FYI, this post is just my opinion on V12 architecture. No code or solutions.
David, thanks. I appreciate the feed back and suggestions. I agree, as I said to an earlier post of yours, that such re-write rules are possible, and it appears now, the ONLY FIX.
The thing that makes me weep is when one considers how much more coding baggage it takes to produce coherent results in V12, than in V4. What you are proposing is pages of extra code, that obfuscates the simple, vector calculus defining a basic exercise in Newtonian Mechanics, that at a glance, by anyone with calculus/physics in their background, not only explains the "physics problem" in one "cell's worth" of V4 code, but also it's complete solution.
Coding in V4 was like mathematical poetry.
Short, sweet, moving, to the point.....
V12?
Not so much ;-)
My contention now is that V12 seems to enforce this unit based "type-checking" too rigorously or too early.

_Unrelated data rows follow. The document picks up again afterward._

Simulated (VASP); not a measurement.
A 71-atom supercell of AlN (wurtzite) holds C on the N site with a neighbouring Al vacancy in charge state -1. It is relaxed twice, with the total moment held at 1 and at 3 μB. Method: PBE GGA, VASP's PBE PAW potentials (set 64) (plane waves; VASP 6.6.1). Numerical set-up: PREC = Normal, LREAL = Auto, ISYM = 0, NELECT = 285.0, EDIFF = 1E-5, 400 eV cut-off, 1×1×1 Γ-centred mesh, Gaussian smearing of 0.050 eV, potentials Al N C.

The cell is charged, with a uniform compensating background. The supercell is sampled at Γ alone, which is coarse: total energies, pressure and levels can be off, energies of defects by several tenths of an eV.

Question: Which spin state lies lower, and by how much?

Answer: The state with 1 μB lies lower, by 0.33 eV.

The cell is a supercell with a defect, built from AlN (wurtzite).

In fact, your code above perfectly defines the approach I am suggesting be hard-coded into kernel implementation of Solve, Plus, Integrate, etc...
That is, as a basic default behavior of Solve/NSolve/Integrate/Plus, etc... in V12 should be implemented in such a way as to "keep the units" correct!
Solve/NSolve, etc... should, by default I believe, ALWAYS return correct magnitudes and correct units, whether such units explicitly defined (via Quantity), or implicitly defined in a unit-less fashion by the central mathematical relationships in the equations being solved. That is my contention (not one widely shared apparently) and I am sticking to it ;-)
Just think of the power this would give to a college student, for example, who is trying to deal with a problem in Newtonian Mechanics, and not a problem about programming language syntax errors.
Just imagine, like the great V4 days, if a student could basically type in, easily, in very few keystrokes, the exact mathematical language shown in his/her textbook on physics or calculus
and evaluate it. The first time I realized this was the V4 default behavior, I fell out of my chair.
I thought such Mathematica behavior was beyond cool!
Like them, I use Mathematica as the world's great "note taking sytem". With it, one can study, explore and take notes so detailed, and perfectly typeset, that the answers just fall off the digital notebook page. To me, Mathematica is a microscope, a telescope, a tool that makes the invisible, visible!
Like them, I am looking for a tool, like V4 surely was, that I can use to explore subjects like Calculus, Physics, Linear Algebra, Logistic Equations, Combinatorics, etc....
But sadly, I have 100s of 1000's of lines of code, that I wrote in V4, exploring the disciplines above, that would never, ever evaluate correctly in V12. For me, that lack of backward compatibility, is a huge personal loss. Years of hard work, now "read only". I selected V4 initially for such adventures in the 1990's because I was confident my efforts, like some old piece of Cobol, would execute everywhere, anywhere and at anytime in the future. Apparently not.
That said, all complaining aside, there is no real competition for the Mathematica and the Wolfram Language.
Mathematica is a superb engineering feat. For my money, no Jupyter fronted whatever, could ever hold a candle to Mathematica. Some of the stuff that has been added post V4 are astounding, like DynamicModules. Wow!
But, my work in V4 was just a retired engineer's "fly fishing adventure", minus the Zika and the Dengue. I enjoy Mathematica the same way I enjoy skimming the tree tops in Cessna 182 on floats, and popping down onto clear Maine lakes or the way I use my '57 ES-175 when transcribing Joe Pass chord-solos... for the sheer, unrivaled buzz of it!
The first time I saw Mathematica was in the late 1980's, at General Dynamics, where I helped program the four parallel, flight control computers of the F16 A/B in Jovial. Mathematica V1
and it was running an original Apple Lisa, if memory serves. I was dazzled then. I still am!
I will always keep a licensed copy of Mathematica on my machine, as I have done for three decades. I am a dye-hard fan!
I just won't be able to "fly it" like I could in V4 apparently.
It is now a different vehicle ;-)
Thanks for everyone's help.
The last example, has no simple syntactical solution that produces both correct magnitudes and correct units for the output of Solve, at least none I have found after weeks of searching. There are some great YOUTUBE vids by Wolfram guys talking about the features of Quantity, but the bulk of those are about simple unit conversions and large currated libraries of mathematical constants, etc...
I have yet to find a single YOUTUBE or webpage, anywhere, where this sort of basic physics problem, is handled in the most compact vector calculus, and where Solve/NSolve return all explicit and implicit defined units for all variables.